To answer this question, we have to assume that the given buffer solution is an ideal solution of which the total volume of it always equals to the summed volumes of sodium ethanoate ($\ce{NaOAc}$) and $\ce{HCl}$ solutions when they are added together. It should also be assumed that $\mathrm{p}K_\mathrm{a}$ of ethanoic acid (acetic acid; $\ce{HOAc}$) is given ($\mathrm{p}K_\mathrm{a} = 4.76$).

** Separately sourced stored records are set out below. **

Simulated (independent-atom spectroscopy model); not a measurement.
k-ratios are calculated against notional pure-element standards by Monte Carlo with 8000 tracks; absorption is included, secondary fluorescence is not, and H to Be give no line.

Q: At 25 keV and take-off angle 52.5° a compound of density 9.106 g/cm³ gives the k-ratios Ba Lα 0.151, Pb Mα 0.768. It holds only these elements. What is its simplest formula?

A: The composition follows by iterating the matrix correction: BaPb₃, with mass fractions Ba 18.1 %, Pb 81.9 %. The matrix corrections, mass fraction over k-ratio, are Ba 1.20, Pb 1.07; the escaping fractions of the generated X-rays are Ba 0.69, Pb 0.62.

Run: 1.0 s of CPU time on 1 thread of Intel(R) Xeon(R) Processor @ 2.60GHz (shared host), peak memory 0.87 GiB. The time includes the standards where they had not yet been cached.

When added together, $\ce{HCl}$ (a strong acid) and $\ce{NaOAc}$ (weekly basic salt) react completely to give $\ce{HOAc}$ and $\ce{NaCl}$, according to the following equation:
$$\ce{NaOAc + HCl -> HOAc + NaCl} \tag{1}$$
Suppose you added $x$ volume of $\ce{NaOAc}$ and $y$ volume of $\ce{HCl}$ to make the $\pu{1.0L}$ of buffer ($\mathrm{pH} = 4.43$). Thus if units of $x$ and $y$ are $\pu{L}$, then:
$$x + y = 1 \tag {2}$$
And, after acid-base reaction, according to the chemical equation given above and equation $(2)$, remaining amounts of $\ce{NaOAc}$ in $\pu{mol}$ is $(0.3x-0.2y)=\left(0.3x-0.2(1-x)\right)= (0.5x-0.2)$ and amounts of $\ce{HOAc}$ formed in $\pu{mol}$ is $0.2y= 0.2(1-x)=(0.2-0.2x)$. Thus, since total volume of buffer is $\pu{1.0 L}$, respective concentrations of $\ce{NaOAc}$ and $\ce{HOAc}$ in the solution are as follows:
$$\ce{[NaOAc]} = (0.5x-0.2)/1.0=(0.5x-0.2) \text{ and } \ce{[HOAc]} = (0.2-0.2x)/1.0 = 0.2-0.2x$$
Now you can substitute these values to Henderson-Hasselbalch equation:
$$\mathrm{pH} = \mathrm{p}K_\mathrm{a} + \log \frac{\ce{[NaOAc]}}{\ce{[HOAc]}}$$
$$4.43 = 4.76 + \log \frac{(0.5x-0.2)}{(0.2-0.2x)}$$
Thus,
$$ \log \frac{(0.5x-0.2)}{(0.2-0.2x)}= 4.43 - 4.76= -0.33$$
$$ \frac{(0.5x-0.2)}{(0.2-0.2x)}= 10^{-0.33} = 0.468$$
Once you solved for $x$, you would get, $x=0.495$ and $y=1.0-0.495=0.505$ in $\pu{L}$, respectively (or $495$ and $\pu{505 mL}$). Thus, I'd say the given answers for your question is incorrect.